A Good Parable for a Sukkah
by Lois Tverberg
"Why do you call Me, `Lord, Lord,' and do not do what I say? Everyone who comes to Me and hears My words and acts on them, I will show you whom he is like: he is like a man building a house, who dug deep and laid a foundation on the rock; and when a flood occurred, the torrent burst against that house and could not shake it, because it had been well built. "But the one who has heard and has not acted accordingly, is like a man who built a house on the ground without any foundation; and the torrent burst against it and immediately it collapsed, and the ruin of that house was great."
                                                                                                      Luke 6:46 - 49

In a week, Jewish people will be celebrating Sukkot, when they build booths to remember how they lived in tents for 40 years when God led them through the desert to the Promised Land. Jesus would have celebrated this every year of his life, and probably made the walk to Jerusalem often to celebrate at the Temple with millions others.

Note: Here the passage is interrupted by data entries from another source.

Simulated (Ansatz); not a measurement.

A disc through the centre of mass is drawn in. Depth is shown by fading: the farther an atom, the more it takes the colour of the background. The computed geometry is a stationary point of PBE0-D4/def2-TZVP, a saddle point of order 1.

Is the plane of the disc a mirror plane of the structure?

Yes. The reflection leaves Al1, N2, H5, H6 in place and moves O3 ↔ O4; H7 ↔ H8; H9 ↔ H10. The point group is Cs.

The booths of Sukkot are built according to a tradition that mandates that they are not a permanent structure. They are made of natural materials and open on one side, and branches are laid loosely across the roof, so that you can see at least one star above. Nowadays, it is often a family project to build one, using a few poles or boards and some cloth and branches. Even though people are supposed to sleep in them or at least eat meals in them, it isn't unheard of that they will blow down before the week is over.

In Jesus' time, Jerusalem would have been filled with booths, as travelers would have used them as temporary housing in the city. Rabbis often taught using physical examples around themselves, and I wonder whether Jesus was standing next to a sukkah, giving it a strong shake, when he said the words of today's passage. Even if it was a particularly well-built one, because it didn't have a foundation, it would have rattled and swayed violently with a tug from his strong carpenter's arm.

While it is good to learn the lesson from the Sukkah that our lives are fragile and God is our true protection, Jesus teaches that we should learn another one - that we need to move out of the fragile house of a life without foundations to one built on rock, and the only way to do that is to build our lives according to the master builder's plan.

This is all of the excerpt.